By Will Bunch
Web Exclusive: 02.21.06
Ever conscious of political fashion, Rick Santorum wanted to demonstrate that he, too, was a “compassionate conservative” in 2000, when the Bush campaign popularized the phrase. Santorum helped sponsor the Good Neighbor Initiative, a fund-raising drive that netted $700,000, mostly from big corporations, to do good works in Philadelphia.
“When I found out the Republican convention was coming to Philadelphia, I thought: ‘Wouldn’t it be a great thing to leave something positive behind other than a bunch of parties and a bunch of garbage?’” Santorum told the Philadelphia Inquirer.
In 2001, he launched the Operation Good Neighbor Foundation. The charity, which seeks to award money to faith-based groups and other organizations that combat poverty and social ills like teen pregnancy, has a Web page loaded with photos of a smiling Santorum, posing with oversized checks and leaders of community groups. So far, according to the site, the Senator’s charity has doled out $474,000.

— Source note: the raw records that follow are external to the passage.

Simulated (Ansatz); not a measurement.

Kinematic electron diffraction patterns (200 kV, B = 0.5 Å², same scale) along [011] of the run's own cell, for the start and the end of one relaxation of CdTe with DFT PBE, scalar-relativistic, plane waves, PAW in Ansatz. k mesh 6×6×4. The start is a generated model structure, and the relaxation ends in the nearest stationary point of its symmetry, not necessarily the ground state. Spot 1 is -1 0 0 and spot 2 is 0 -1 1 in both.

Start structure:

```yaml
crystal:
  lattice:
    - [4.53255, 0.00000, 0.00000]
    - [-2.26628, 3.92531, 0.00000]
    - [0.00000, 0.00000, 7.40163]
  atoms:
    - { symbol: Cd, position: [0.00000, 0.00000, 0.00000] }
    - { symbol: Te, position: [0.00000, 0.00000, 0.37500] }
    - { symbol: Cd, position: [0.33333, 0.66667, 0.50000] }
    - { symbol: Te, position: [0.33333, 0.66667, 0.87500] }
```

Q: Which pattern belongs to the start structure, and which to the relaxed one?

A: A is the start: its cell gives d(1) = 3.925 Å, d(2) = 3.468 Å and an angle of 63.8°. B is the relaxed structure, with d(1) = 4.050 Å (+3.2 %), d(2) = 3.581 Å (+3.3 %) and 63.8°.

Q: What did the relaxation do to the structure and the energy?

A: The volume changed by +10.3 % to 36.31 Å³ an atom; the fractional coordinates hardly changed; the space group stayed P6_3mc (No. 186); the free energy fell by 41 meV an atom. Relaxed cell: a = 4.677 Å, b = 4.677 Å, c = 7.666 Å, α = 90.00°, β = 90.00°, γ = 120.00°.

But public records show that the group has raised considerably more than that since its inception in 2001. A review of federal tax returns filed by the foundation for 2001, 2002, and 2003 shows that the charity spent just 35.9 percent of the nearly $1 million raised on its charitable grants, while spending 56.5 percent on expenses like salaries, fund-raising commissions, travel, conference costs, and rent. Charity experts say that charitable groups should spend at least 75 percent of their money on program grants, and that donors should beware of organizations that spend as little as Santorum’s has.
“The majority of organizations are able to meet that 75 percent figure,” says Saundra Miniutti of Charity Navigator, a watchdog group. Without addressing Santorum’s charity specifically, she noted that nonprofits spending in the range of just one-third on programs are “extremely inefficient.”